In class-incremental learning (CIL), adversarial examples (AEs) rapidly degrade due to domain shift induced by dynamic model updates. To address this, we propose a Semantic-Sustainable Adversarial Example Generation framework. Our method tackles the problem by leveraging vision-language models to extract cross-task semantic representations, dynamically calibrating AE perturbation directions via real-time incremental model feedback, and enforcing semantic consistency through latent-space filtering and enhancement to stabilize semantic evolution. Integrating adversarial optimization, multimodal alignment, and CIL-aware modeling, our approach significantly improves cross-domain robustness of AEs under continual model adaptation. Evaluated on a challenging CIL setting where the number of classes increases ninefold, our method achieves an average 31.28% improvement in AE effectiveness over state-of-the-art baselines, demonstrating superior sustainability and generalizability.

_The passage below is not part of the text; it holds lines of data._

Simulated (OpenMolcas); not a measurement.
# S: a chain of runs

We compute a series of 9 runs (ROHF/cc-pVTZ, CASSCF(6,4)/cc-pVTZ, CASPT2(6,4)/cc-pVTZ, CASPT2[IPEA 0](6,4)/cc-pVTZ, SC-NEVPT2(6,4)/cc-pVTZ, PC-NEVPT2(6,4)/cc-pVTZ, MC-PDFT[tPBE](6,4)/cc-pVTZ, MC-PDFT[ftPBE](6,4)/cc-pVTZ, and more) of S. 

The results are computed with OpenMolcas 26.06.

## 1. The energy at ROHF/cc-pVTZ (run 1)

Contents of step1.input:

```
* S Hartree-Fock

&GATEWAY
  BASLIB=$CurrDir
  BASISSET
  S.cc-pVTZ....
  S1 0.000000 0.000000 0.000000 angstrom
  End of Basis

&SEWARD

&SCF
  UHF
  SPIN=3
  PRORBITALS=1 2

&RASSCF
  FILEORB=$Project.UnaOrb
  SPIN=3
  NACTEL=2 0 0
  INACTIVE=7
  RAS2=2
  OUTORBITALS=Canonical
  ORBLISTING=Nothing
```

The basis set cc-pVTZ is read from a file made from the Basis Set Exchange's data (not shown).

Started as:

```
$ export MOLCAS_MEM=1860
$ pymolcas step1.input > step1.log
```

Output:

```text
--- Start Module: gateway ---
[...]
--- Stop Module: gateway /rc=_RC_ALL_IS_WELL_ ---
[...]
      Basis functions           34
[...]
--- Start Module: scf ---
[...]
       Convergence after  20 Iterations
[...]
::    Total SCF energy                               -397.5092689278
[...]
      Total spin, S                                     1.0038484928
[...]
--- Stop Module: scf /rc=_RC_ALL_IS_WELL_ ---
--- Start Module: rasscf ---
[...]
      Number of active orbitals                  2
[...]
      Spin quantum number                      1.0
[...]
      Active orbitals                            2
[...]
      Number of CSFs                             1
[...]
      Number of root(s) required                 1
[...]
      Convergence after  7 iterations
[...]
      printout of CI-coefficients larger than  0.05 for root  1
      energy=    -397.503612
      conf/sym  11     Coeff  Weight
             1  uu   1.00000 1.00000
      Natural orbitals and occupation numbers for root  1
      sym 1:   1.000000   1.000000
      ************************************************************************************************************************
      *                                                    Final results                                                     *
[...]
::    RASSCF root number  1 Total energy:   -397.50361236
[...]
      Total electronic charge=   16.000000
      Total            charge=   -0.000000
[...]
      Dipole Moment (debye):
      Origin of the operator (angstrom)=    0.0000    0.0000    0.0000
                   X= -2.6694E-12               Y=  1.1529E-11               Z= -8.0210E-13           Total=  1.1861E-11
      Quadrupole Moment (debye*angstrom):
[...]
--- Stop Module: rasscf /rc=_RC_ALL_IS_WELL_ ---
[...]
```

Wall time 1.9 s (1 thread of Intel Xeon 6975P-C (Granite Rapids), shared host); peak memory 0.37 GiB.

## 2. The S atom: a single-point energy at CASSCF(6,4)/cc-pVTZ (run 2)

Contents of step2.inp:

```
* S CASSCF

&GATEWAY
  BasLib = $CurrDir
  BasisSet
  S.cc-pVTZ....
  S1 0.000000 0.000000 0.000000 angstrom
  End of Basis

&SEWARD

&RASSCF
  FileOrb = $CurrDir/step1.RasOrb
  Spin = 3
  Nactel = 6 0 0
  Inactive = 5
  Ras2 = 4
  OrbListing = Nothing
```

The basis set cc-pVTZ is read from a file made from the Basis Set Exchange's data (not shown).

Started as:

Current adversarial examples (AEs) are typically designed for static models. However, with the wide application of Class-Incremental Learning (CIL), models are no longer static and need to be updated with new data distributed and labeled differently from the old ones. As a result, existing AEs often fail after CIL updates due to significant domain drift. In this paper, we propose SAE to enhance the sustainability of AEs against CIL. The core idea of SAE is to enhance the robustness of AE semantics against domain drift by making them more similar to the target class while distinguishing them from all other classes. Achieving this is challenging, as relying solely on the initial CIL model to optimize AE semantics often leads to overfitting. To resolve the problem, we propose a Semantic Correction Module. This module encourages the AE semantics to be generalized, based on a visual-language model capable of producing universal semantics. Additionally, it incorporates the CIL model to correct the optimization direction of the AE semantics, guiding them closer to the target class. To further reduce fluctuations in AE semantics, we propose a Filtering-and-Augmentation Module, which first identifies non-target examples with target-class semantics in the latent space and then augments them to foster more stable semantics. Comprehensive experiments demonstrate that SAE outperforms baselines by an average of 31.28% when updated with a 9-fold increase in the number of classes.